Internet safety: Whose job to teach kids about it?

Debate persists on whose responsibility it is – parents or teachers – to instruct young people in Internet safety.

By Stacy Teicher Khadaroo Staff writer / February 26, 2010

The proverbial "village" could be doing a better job of raising America's young people to be safe and ethical online, a new cybersafety survey suggests.

Only about half of school administrators report that their districts require lessons in online safety as part of their curriculum. About four out of 10 teachers have taught nothing about security issues such as changing passwords or avoiding the dangers of social networking sites in the past 12 months. And three out of 10 have taught nothing about online ethics.

"There's no national consensus around what we are supposed to be teaching kids about being participants in a digital age," says Michael Kaiser, executive director of the National Cyber Security Alliance, a nonprofit that commissioned the survey.

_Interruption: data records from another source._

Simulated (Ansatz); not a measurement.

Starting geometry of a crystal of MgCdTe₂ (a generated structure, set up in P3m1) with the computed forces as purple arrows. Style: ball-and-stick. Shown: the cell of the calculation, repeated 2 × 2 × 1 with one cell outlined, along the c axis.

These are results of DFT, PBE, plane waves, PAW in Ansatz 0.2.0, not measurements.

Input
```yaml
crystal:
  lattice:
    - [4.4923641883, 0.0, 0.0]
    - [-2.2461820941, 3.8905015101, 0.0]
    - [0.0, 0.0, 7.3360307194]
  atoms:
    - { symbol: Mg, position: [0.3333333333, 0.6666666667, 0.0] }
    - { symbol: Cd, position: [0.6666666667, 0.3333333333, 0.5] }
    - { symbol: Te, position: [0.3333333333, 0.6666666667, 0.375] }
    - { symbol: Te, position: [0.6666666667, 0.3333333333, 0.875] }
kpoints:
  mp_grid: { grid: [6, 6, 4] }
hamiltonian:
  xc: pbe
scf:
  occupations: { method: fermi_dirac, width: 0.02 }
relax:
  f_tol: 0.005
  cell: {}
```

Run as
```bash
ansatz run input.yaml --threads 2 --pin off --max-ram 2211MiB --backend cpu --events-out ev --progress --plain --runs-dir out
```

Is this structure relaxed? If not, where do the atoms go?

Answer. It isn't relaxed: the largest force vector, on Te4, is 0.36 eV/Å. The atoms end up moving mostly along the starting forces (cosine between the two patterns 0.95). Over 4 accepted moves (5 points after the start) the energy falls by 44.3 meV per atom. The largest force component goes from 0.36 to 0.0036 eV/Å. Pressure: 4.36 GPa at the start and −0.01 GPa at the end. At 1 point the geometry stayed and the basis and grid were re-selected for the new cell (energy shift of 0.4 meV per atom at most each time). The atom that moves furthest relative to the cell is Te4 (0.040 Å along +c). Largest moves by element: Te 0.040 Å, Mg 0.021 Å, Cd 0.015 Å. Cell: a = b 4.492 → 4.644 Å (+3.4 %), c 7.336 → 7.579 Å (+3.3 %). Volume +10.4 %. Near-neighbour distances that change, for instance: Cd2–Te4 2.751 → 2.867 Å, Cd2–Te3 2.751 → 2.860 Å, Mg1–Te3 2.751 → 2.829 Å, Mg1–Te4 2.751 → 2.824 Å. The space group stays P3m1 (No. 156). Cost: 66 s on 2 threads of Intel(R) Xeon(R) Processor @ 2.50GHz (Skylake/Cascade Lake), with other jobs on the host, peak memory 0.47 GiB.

As cyberbullying-linked student suicides and computer hacking continue to make headlines, nearly all educators and school technology coordinators agree it's important to teach about cybersecurity and cyberethics. But "there seems to be some confusion about who is supposed to be doing it and how much they're supposed to be doing," Mr. Kaiser says. The survey found that seven out of 10 teachers think parents should be primarily responsible for cybersafety lessons. But nearly half of school administrators say teachers should be primarily responsible.